Unhappily for Buchanan, the House bill contained an amendment that the Senate version lacked, and the whole question was now thrown into a House-Senate conference committee for resolution. At the urging of William H. English of Indiana, one of the three House conferees, a compromise was devised that accepted Lecompton and the statehood of Kansas—provided that the Lecompton constitution was resubmitted to the people of Kansas for a federally supervised election. Douglas, however, mistrusted Lecompton no matter who supervised an election; and his enemies in Congress foolishly persuaded Buchanan that anything that Douglas opposed was the perfect thing for the president to support. The English attachment passed both House and Senate on April 30, 1858. Accordingly, the Lecompton constitution went back to the voters of Kansas for a third time, and to the hideous embarrassment of Buchanan, the voters of Kansas turned out on August 30 and rejected Lecompton by a vote of 11,812 to 1,926.
47
Buchanan had lost one of the most vicious political struggles in the history of Congress, Southern Democrats had seriously damaged the patience of their Northern counterparts, and Buchanan loyalists in the North were unseated wholesale by upstart Republicans in the 1858 congressional elections. In the state elections a year later, Republicans seized control of the legislatures and governorships of the New England states, Ohio, Pennsylvania, Minnesota, and Iowa. To add insult to injury, Douglas successfully won reelection to the Senate after a grueling campaign against the new rising Republican star of Illinois, Lincoln. In fact, almost the only Northern Democrats who survived Northern anger over Lecompton were anti-administration Douglasites.

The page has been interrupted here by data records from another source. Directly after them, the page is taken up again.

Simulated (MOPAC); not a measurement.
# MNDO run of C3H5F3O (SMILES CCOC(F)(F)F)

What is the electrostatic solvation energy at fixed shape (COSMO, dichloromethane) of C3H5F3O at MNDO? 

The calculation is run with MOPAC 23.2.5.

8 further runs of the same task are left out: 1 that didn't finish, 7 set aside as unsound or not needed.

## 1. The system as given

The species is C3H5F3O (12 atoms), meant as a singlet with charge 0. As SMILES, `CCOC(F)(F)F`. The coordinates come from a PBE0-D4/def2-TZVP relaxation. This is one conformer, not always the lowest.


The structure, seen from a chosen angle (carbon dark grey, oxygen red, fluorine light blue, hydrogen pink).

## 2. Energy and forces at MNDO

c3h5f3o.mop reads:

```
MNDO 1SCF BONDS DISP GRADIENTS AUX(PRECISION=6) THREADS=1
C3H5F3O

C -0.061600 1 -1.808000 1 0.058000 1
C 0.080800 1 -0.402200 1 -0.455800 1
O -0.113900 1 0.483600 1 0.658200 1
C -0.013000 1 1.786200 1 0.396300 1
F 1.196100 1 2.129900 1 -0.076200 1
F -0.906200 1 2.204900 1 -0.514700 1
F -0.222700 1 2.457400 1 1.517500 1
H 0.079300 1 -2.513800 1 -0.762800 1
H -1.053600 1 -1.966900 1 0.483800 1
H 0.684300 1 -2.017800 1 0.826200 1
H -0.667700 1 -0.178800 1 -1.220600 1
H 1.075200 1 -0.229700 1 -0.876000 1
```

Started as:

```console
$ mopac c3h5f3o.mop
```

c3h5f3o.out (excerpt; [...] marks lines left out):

Buchanan’s troubles had only begun, and they were now about to be worsened by one of the weirdest episodes in the history of American politics. Few people outside Kansas knew anything about John Brown, and those within Kansas knew him only as the anti-slavery fanatic who had taken his own private revenge on the pro-slavery cause in the murders at Pottawatomie in May 1856. Brown raged against slavery with all the ill-controlled violence of his being. If Brown was a fanatic, he was also something of a visionary: profoundly moved by the injustice of slavery, a champion of the political equality of blacks, willing to break any man-made law in the interest of obeying a higher law of justice and right. “He was always an enigma,” wrote one anti-slavery journalist who met Brown in 1856, “a strange compound of enthusiasm and cold, methodic stolidity,—a volcano beneath a mountain of snow.”
48
Unfortunately for Brown, the temporary peace that Governor Geary brought to Kansas after the Pottawatomie massacre dried up most of the excitement Brown had derived from butchering hapless slaveholders. He took little interest in the debate
over the Lecompton Constitution, and instead he began to cast around for more substantial opportunities to wreak havoc on what he perceived as the satanic minions of the slave aristocracy. In December 1858 he participated in another raid, this time on Fort Scott, which liberated a free-state prisoner and killed a shopkeeper. Brown then raided into Missouri, liberating eleven Missouri slaves whom he then transported to Canada. But Brown got no thanks among the free-staters in Kansas, since his raids only drew the wrath of pro-slavery thugs down on their heads. “I consider it my duty to draw the scene of excitement to some other part of the country,” Brown announced, and once he deposited his fugitives in Canada in March 1859, he gave no more thought to Kansas.
49
Instead, Brown’s eye fell upon Virginia. Between January 1857 and June 1859, Brown began recruiting volunteers and money for a guerilla raid into the Old Dominion. Brown’s plan was to liberate as many slaves as he could find or who would flock to him, establish himself in a stronghold in the western Virginia mountains, and from there engulf all of the South in a massive slave insurrection. The initial object of the raid would be the federal arsenal at Harpers Ferry, on the upper Potomac River, where Brown would be able to seize the arms he would need to defend himself in the Virginia mountains. Listened to dispassionately, Brown’s scheme was bizarre to say the least, and Frederick Douglass, who had known Brown since 1847, tried to talk him out of it, down to almost the last minute. “My discretion or my cowardice made me proof against the dear old man’s eloquence,” Douglass said, reporting that he attempted to convince Brown in his last meeting with him that Harpers Ferry was “a perfect steel trap and that once in he would never get out alive.”